Candlemass – Sweet Evil Sun (Album Review)

Band lineups change through different eras of their musical life; however, it is seldom that any ever go back to their original members nearly forty years later. In the case of Sweden’s own Doom Metal masters Candlemass, they have done just that with Vocalist Johan Längqvist returning to join original guitarist Mats “Mappe” Björkman and Bassist Leif Edling, as well Guitarist Lars Johansson and Drummer Jan Lindh (both mainstays since 1987).
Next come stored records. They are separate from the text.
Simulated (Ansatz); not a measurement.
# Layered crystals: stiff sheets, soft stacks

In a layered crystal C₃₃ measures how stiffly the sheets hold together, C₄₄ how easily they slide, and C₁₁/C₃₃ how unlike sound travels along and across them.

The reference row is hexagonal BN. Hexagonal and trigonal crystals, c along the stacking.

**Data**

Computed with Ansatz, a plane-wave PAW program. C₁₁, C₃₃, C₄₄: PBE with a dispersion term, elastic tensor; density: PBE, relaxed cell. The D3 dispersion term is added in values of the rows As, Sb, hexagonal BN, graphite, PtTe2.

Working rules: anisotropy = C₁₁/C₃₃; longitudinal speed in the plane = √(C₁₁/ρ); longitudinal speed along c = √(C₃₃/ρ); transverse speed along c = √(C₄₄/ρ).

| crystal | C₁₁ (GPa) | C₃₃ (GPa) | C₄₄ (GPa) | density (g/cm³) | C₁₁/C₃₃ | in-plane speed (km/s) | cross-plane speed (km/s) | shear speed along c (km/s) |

In case anyone has forgotten, the Längqvist era pre-dates the whole intriguing time where Messiah Marcolin led the band on vocals from ’86 to ’06. An intriguing, as well as surprising return, the rejuvenated Candlemass first released The Door to Doom in 2019 with Längqvist, but now return with him in 2022 with their latest album Sweet Evil Sun.

Released on November 18, 2022 through Napalm Records, it is safe to say that Candlemass has brought their roots back into the flames once again. As far as the vocalists’ history of the band goes, there have been six, and two others that have stood out – Messiah Marcolin and Mats Levén. Both have undeniable unique, powerful vocals as well as a stage presence that goes above and beyond the call of duty. Nevertheless, Längqvist’s return to the band does very much fit the bill. This in mind, without going any further, Sweet Evil Sun is certainly a great contribution to the broad discography of Candlemass.

Diving into the new album, “Wizard of The Vortex” immediately hits you as an undeniable Candlemass song. There is just no Doom Metal quite like Candlemass, and it is clear they picked some great influences to brand together into their own style; this includes Black Sabbath, Venom, and Mercyful Fate. Next up the title-track fulfills the goal of bringing old school Candlemass styling even more to the front of the theater in 2022. This is while “Angel Battle” offers some of the most energetic moments on the album. Feeling quite Black Sabbath influenced, it holds its own with various melodic shifts, doomy guitar solos, and an ending sermon that is certainly unexpected.

Moving midway into the album, “When Death Sighs” has a unique harmonized vocal duet between Längqvist and Jennie-Ann Smith of Avatarium (a band which once included Leif Edling). Then “Scandinavian Gods” is yet another ode to the history and culture of Candlemass, while “Devil Voodoo” dishes out more catchy melodies, doom-based vocals matched with some interesting heavy hitting drum beats and flourishing guitar riffs. Seven plus minutes in length, “Devil Voodoo” also definitely serves as the album’s ballad experience, but also while being one of the most appealing in terms of outside of the box musical structure. Lastly, near the end, “Goddess” is another lengthy banger of repetitive doom riffs and stellar, strong vocals, while the short one-minute “A Cup of Coffin” closes out the journey nicely.

One of Candlemass’ best attributes is that they can convey Doom Metal in such a sinister way that keeps you very intrigued. With vocals, lyrics, and dark, evil, church vibes that are never dull, they mix the best of the best styles to excel on their own. Going so deep back into their roots, but not quite dating themselves to that time, Candlemass also has seemingly attracted a younger generation to old school Scandinavian Doom Metal. Good to see, let’s hope it does not discredit the modern era vocals and melodic arrangements that Mats Levén also accomplished with Candlemass.

Overall, there really is no bad period in history when it comes to Candlemass. Always reinventing themselves, Cryptic Rock gives Sweet Evil Sun 4 out of 5 stars.